By Lorenzo Totaro
Dec. 23 (Bloomberg) -- Italian consumer confidence fell in December to the lowest in four months on concern that the worst recession since 1992 would boost unemployment.
The Isae Institute’s consumer confidence index dropped to 99.6 from 100.4 in November, the Rome-based research center said today in an e-mailed statement. The reading was in line with the median forecast of 99.5 in a survey of 17 economists by Bloomberg News.
“We expect a significant fall in consumer spending in the fourth quarter,” said Luigi Speranza, an economist at BNP Paribas in Milan. “Consumers can partly benefit from lower energy prices, but the prevailing sentiment is pessimism on the outlook for the labor market and about the financial crisis.”
Italy entered its fourth recession in seven years in the third quarter as the global economic slowdown prompted the country’s biggest manufacturers to cut output and jobs. The euro region’s third-biggest economy is set to contract this year and next, the most prolonged slump since the end of World War II, Italy’s employers’ association Confindustria said on Dec. 16.
Italian consumers were more pessimistic than the European counterparts. French consumer spending unexpectedly rebounded in November as stimulus measures and declining energy prices cushioned the impact of deteriorating economic growth, Insee, the national statistics office in Paris, said today. Consumer confidence for January in Germany, Europe’s biggest economy, was unchanged, a separate report showed yesterday.
Job Cuts
Companies in Italy’s $2.3 trillion economy cut jobs and stepped up layoffs to weather the global economic slowdown and credit crunch. Telecom Italia SpA, the country’s largest phone company plans to trim another 4,000 jobs after paring its revenue forecast. The company and unions agreed in September on a plan to eliminate 5,000 positions by 2010 on a voluntary basis.
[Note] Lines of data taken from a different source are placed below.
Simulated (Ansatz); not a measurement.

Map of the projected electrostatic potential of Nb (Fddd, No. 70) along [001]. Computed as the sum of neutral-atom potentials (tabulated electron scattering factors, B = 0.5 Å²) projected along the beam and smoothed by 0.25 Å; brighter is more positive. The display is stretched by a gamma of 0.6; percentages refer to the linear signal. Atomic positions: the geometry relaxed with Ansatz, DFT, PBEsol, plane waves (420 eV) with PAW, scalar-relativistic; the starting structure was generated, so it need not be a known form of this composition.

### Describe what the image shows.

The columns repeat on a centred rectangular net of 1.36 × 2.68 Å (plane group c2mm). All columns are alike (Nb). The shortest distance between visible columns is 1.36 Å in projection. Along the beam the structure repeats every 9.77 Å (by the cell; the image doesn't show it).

As slumping consumer confidence holds back demand for its cars, Fiat SpA, Italy’s biggest manufacturer will shut three of its biggest Italian plants for two additional weeks. The carmaker also announced it will temporarily lay off 48,000 workers, more than half its Italian staff, through Jan. 10.
A record number of Italian managers were fired this year, Corriere della Sera reported on Dec. 18, citing national company managers’ association Federmanager. About 5,000 of Italy’s 82,000 management positions were eliminated in 2008, compared with 3,000 last year when the economy first began showing signs of a slowdown, the newspaper said.
Sales Falling
Italian retail sales fell in October, a separate report showed today. An index compiled by the Rome-based national statistics office, Istat, dropped 0.3 percent from a revised gain of 0.2 percent in September. Istat originally reported a monthly gain of 0.3 percent in October.
Consumers are getting some relief from a plunge in oil prices that is cutting gasoline and heating costs and bringing down the inflation rate. Consumer prices rose 2.7 percent in November, the slowest pace in 11 months, as lower energy costs and the recession made it harder for producers and retailers to raise prices. The inflation rate had reached a six-year high of 4.1 percent in August. The price of crude has fallen by more than two thirds to less than $34 a barrel this month from a record $147.27 on July 11.
Christmas Gloom
Italian workers, concerned about the recession, will spend less of their annual Christmas bonus than last year and put more money aside to cope with harder economic times, retail association Confcommercio said.
To boost spending, Prime Minister Silvio Berlusconi’s government on Nov. 28 presented an 80 billion-euro ($115 billion) economic stimulus plan that includes cash payments to low-income families. The government will also force banks to link new variable-rate mortgages to the European Central Bank’s benchmark rate, rather than money-market rates, which have surged.
The ECB has cut its key interest rate by 175 basis points to 2.5 percent since early October to combat recession and investors bet it will lower borrowing costs to at least 2 percent in January, Eonia forward contracts show. Policy makers have indicated in recent days that they’re reluctant to decrease rates much further.
Isae conducted its survey of 4,000 companies between Dec. 1 and Dec. 19.